Section 5.1 presents the experimental setup. As Fig. 9 shows, three experiments E1-E3 were performed to solve the questions (e.g., Experiment E2 supported answering Questions Q2, Q3, and Q5). Sections 5.2-5.6 describe these experiments and the specific metrics used to answer the questions. The detailed results and all the material needed to replicate our experiments are available in the public repositories presented in Section 8.

Fig. 9
figure 9

Relationship between questions and experiments

5.1 Experimental setup

The samplers were tested against a suite of 218 models encoded as Boolean formulas in all of the following formats:

  1. 1.

    DIMACS, which is the format QuickSampler, Smarch, Spur, and Unigen2 use as input. These samplers rely on SAT technology, and DIMACS is the format for Conjunctive Normal Form (CNF) formulas that SAT technology uses.

  2. 2.

    DDDMP, which is the format BDDSampler and its underlying library CUDD use for BDDs.

  3. 3.

    NNF, which is the format KUS uses for d-DNNFs.

In particular,

  • The DIMACS files of the industrial SAT formulas and JHipster were retrieved from Plazar et al. (2019).

  • The DIMACS file of LargeAutomotive was gathered from Krieter et al. (2018).

  • The DIMACS file of DellSPLOT was obtained from Nöhrer and Egyed (2013).

  • We generated the DIMACS files of axTLS, Fiasco, uClibc, ToyBox, BusyBox, and EmbToolkit by processing their Kconfig specifications with our tool Kconfig2LogicFootnote 22 (Fernandez-Amoros et al. 2019).

  • We generated all DDDMP files from their corresponding DIMACS files with our tool Logic2BDDFootnote 23 (Fernandez-Amoros et al. 2020).
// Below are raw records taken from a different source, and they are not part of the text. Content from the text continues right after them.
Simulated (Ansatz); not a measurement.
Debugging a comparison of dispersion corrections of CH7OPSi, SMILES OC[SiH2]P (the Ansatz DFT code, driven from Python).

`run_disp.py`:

  • We generated all NNF files from their respective DIMACS files with the d-DNNF compiler d4 (Lagniez and Marquis 2017) that is embedded in KUS.

In total, 209 are industrial SAT formulas (mostly modeling integrated circuits) that are typically used as a benchmark in the SAT-sampling literature (Achlioptas et al. 2018; Chakraborty 2015; Plazar et al. 2019). The remaining nine models represent configurable software systems. Table 2 describes the nine configuration models (the largest model is also referred as Automotive02 in the SPL literature (Krieter et al. 2018)).

Table 2 Software configuration models included in the benchmark

The histogram in Fig. 10 shows the model size distribution according to their number of variables. Since there is a wide range from the smallest model in the benchmark to the largest one (from 14 to 18,570 variables), the scale has been logarithmically transformed to shrink the range and thus facilitate the figure interpretation (see Chapter 5 of Winter (2020) for an explanation on logarithmic scale transformations). The scatter plot in Fig. 10 represents the model sizes in terms of their variables and clauses. The grey regression line shows that \(\mathrm {Log}_2(\mathrm {\#Clauses})\) depends on \(1.35 + 1.03\cdot \mathrm {Log}_2(\mathrm {\#Variables})\). Points corresponding to configuration models are labeled, and models with more and fewer clauses than those predicted by the linear regression are colored red and blue, respectively. Note that in the interval [9.88, 11.2] of \(\mathrm {Log}_2(\mathrm {\#Variables})\) there are only 5 models, and all of them have fewer clauses than predicted. As these models are simpler in terms of clauses, processing them requires less time than expected for their variable number, and thus regression curves in Figs. 12, 17, and 16 will show positive convexity in that interval.

Fig. 10
figure 10

Size of the benchmark models in terms of the number of variables and clauses

The experiments were run on an Intel(R) Core(TM) i7-6700HQ, 2.60GHz, 16GB RAM, operating Linux Ubuntu 19.10. Samplers were executed on a single thread (i.e., with no parallelization), and without considering any Boolean formula preprocessing, such as Minimal Independent Support (MIS) (Ivrii et al. 2016).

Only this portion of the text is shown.